Abstract

Many of us know Robin Boyd for a series of fascinating books, including India and the Latin Captivity of the Church (1974), Khristadvaita: a Theology for India (1977), introductions to individual Indian theologians, Appasamy, Parekh and Fakirbhai, but above all for the still indispensable Introduction to Indian Christian Theology (1969, enlarged edition 1975). All these were fruits of Boyd’s twenty years in Gujerat, India, where he worked as a missionary of the Irish Presbyterian Church from 1954 to 1974.
Now, forty years on and retired in Edinburgh, he has been given an opportunity by an Indian admirer, Siga Arles of the Centre for Contemporary Christianity in Bangalore, to paint a rich background to his Indian years. Beyond Captivity consists of 19 pieces ‘From an Indian Desk’ and a further 12 ‘Looking Back and Looking Forward’. The overall title, ‘Beyond Captivity’, signals his recognition of an Indian Christian theology that found its own distinctive ‘shape’. After a century of missionary beginnings, Boyd identifies from about 1890 to 1920 a Gujerati Christian ‘golden age’, including the poetry of Ratnagrahi, whose hymns, ‘full of deep theological meaning, [are] still on the lips of thousands’. For this and the subsequent period, Boyd’s explorations widened, both regionally and ecumenically, to cover the work of many of those who figure in his Edinburgh doctoral thesis of 1966, ‘The Place of Dogmatic Theology in the Indian Church’, and its more popular sequel, the well-known Introduction of 1969.
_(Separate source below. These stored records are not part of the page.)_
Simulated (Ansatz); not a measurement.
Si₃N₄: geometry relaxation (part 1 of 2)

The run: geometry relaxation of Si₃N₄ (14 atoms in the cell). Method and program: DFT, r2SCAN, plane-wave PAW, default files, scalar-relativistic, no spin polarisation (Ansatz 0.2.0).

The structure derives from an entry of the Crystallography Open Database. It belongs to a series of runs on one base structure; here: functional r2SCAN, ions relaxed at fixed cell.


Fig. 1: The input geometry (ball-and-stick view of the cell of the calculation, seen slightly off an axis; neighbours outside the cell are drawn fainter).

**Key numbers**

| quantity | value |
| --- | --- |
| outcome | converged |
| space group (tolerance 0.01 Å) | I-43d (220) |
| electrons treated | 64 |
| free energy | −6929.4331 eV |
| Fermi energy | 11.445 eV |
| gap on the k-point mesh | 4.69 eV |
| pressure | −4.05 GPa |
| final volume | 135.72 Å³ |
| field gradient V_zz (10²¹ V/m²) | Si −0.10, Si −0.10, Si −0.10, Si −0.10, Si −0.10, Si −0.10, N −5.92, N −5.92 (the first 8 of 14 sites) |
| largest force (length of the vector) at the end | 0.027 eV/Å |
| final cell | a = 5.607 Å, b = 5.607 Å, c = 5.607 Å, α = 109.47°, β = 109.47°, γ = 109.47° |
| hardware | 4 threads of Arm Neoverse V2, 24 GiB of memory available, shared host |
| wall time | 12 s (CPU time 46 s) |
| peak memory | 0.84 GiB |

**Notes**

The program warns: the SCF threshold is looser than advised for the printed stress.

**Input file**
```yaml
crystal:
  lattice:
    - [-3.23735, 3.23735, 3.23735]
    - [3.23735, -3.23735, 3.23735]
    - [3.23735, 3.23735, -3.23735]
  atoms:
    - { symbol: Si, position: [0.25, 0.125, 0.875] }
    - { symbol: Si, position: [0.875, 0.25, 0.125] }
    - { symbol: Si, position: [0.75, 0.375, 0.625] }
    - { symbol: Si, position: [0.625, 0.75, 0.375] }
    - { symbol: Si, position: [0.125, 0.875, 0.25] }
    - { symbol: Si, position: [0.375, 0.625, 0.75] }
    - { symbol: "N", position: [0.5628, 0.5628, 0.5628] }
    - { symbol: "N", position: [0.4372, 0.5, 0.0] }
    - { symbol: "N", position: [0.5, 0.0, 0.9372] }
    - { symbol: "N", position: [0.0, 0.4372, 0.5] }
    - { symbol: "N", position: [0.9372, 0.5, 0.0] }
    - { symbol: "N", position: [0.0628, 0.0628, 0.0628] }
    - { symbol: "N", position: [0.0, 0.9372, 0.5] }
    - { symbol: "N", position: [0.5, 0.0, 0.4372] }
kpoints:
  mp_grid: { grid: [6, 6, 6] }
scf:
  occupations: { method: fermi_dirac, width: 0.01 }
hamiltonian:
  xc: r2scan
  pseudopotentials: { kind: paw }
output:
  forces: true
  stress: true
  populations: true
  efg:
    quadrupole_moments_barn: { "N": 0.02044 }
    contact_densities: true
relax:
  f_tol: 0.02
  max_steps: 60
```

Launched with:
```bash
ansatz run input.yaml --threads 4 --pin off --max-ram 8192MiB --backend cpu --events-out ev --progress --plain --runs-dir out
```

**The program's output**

Two pieces from Boyd’s Indian desk are appreciations of his ‘beloved guru’ at Basel in 1953–54, Karl Barth. Barth had given him ‘an interesting commission …When you go to India, I want you to find out if all these big thick books I have written have any meaning there or not’. For Boyd himself, they plainly had decisive meaning, and provided a reliable compass for his explorations.
These explorations have continued beyond the issues touching on Boyd’s twenty years in India, and the final twelve pieces, while giving us some of his most moving reflection on Gujerati poetry, go on to acknowledge the importance of the emergence of Dalit theology and move out to deal with aspects of critical theory and urgent issues touching upon (inter alia) Christian and Islamic eschatologies and a theology of creation.
‘Theophrastus, at four score and ten, had but begun his Characters of Men’. Robin Boyd cannot be far off four score and ten, and, with his trusty compass, continues his explorations, setting us an inspiring example.